They played the full 60, but five minutes is all Canada needed in their 8–1 win over Russia Tuesday night. In that five minutes they scored five goals and absolutely dominated the sixth-ranked team in the world.
With the win, Canada can now clinch a spot in the semi-finals with a win over Finland on Thursday night. The tournament is set up so that the top four teams from last year’s tournament play in group A, all of them are guaranteed at least a spot in the quarterfinals and the top two teams will get a bye straight into the semi-finals.
The game didn’t start the way that Canada would have wanted it to. The team seemed tentative in the offensive zone and were making just one pass too many, when a shot on net would have been more effective.
The Russians came out of the gate playing well, and despite Canada controlling most of the game, it didn’t come as a complete shock when Russia opened the scoring seven minutes into the first period.
A weak shot from Iya Gavrilova was deflected by a Canadian defender on its way to the net and completely fooled Charline Labonté in goal for Canada.
The Russian lead held up for the remainder of the period and Team Canada knew they would have to make some changes heading into the second.

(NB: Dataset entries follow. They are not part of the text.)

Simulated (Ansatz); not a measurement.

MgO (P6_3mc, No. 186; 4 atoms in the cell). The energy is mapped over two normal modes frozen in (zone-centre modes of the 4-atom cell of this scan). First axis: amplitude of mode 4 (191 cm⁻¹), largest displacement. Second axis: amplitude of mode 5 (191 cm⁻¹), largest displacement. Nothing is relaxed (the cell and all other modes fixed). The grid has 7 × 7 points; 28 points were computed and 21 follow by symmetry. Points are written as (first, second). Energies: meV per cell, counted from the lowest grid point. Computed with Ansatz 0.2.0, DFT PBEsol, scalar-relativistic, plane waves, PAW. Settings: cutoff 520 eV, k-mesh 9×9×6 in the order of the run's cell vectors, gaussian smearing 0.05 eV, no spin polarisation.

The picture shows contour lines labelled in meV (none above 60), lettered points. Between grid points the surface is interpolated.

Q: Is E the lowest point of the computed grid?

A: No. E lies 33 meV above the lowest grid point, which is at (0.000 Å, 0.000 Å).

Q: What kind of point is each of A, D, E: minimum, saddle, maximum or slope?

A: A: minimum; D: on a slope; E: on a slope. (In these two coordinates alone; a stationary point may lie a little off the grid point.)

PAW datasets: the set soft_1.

“We made a few adjustments in terms of what they were doing in the neutral zone and how they were playing defensively. So we knew we needed to skate the puck a little bit more, get it deep and be in a better position to support the puck and the goals were going to come. We had a lot of good chances in the first period so we knew we just had to stay on them and put the puck in the back of the net,” said Team Canada defenceman Meaghan Mikkelson.
And put the puck in the back of the net they did.
Just 40 seconds into the second period Rebecca Johnston let a shot go that finally found its way past Anna Prugova in the Russian net and tied the game up for the Canadians.
Team Canada wasn’t done there however. A floating slapshot from Halli Krzyzaniak hit the back of the net just two minutes after Johnston’s goal.
Before the in-rink announcer had the chance to tell the 4,500-plus fans in the rink who scored the previous goal, Jennifer Wakefield skated past the Russian defenders and managed to slide the puck into the net while falling down, giving Canada three goals on its first four shots of the period.
That goal prompted Russian coach Mikhail Chekanov to pull Prugova from the net and replace her with Maria Sorokina.
Sorokina wouldn’t fare much better against the potent Canadian attack. Just one minute after her introduction to the game, Mikkelson buried a rebound to give Canada a 4–1 lead.
After the swarm of Canadian goals the Russian team lost their discipline. They were given two penalties on the same play leading to a 5-on-3 advantage for Canada. Mikkelson scored again on the power play, just 40 seconds after her first goal, giving Canada a 5–1 lead.
“We just had to get that first goal. We had a lot of chances in the first period so I think just going into that second period, we weren’t down on ourselves. We knew we had to just keep getting shots on net,” said Rebecca Johnston on Canada’s five-goal scoring burst.
The rest of the game played out with Canada controlling the puck, causing the disheartened Russians to chase the game without any real chance of working their way back into it.
The one concerning factor of Team Canada’s play after the first period was the penalties that they took.
The end of the second period and the beginning of the third can only be described as a parade to the penalty box for Team Canada. While they were able to kill off all of the Russian power plays, Canada has taken 13 penalties in the two games they’ve played.
“I think that something we need to be better at moving forward is the discipline. We know kind of what the refs are going to call now, the little hooks, interference and sticks and all that, so it’s good that this is happening early on in the tournament so that we know that that’s something we can’t do moving forward. We have to stay out of the box,” Mikkelson said.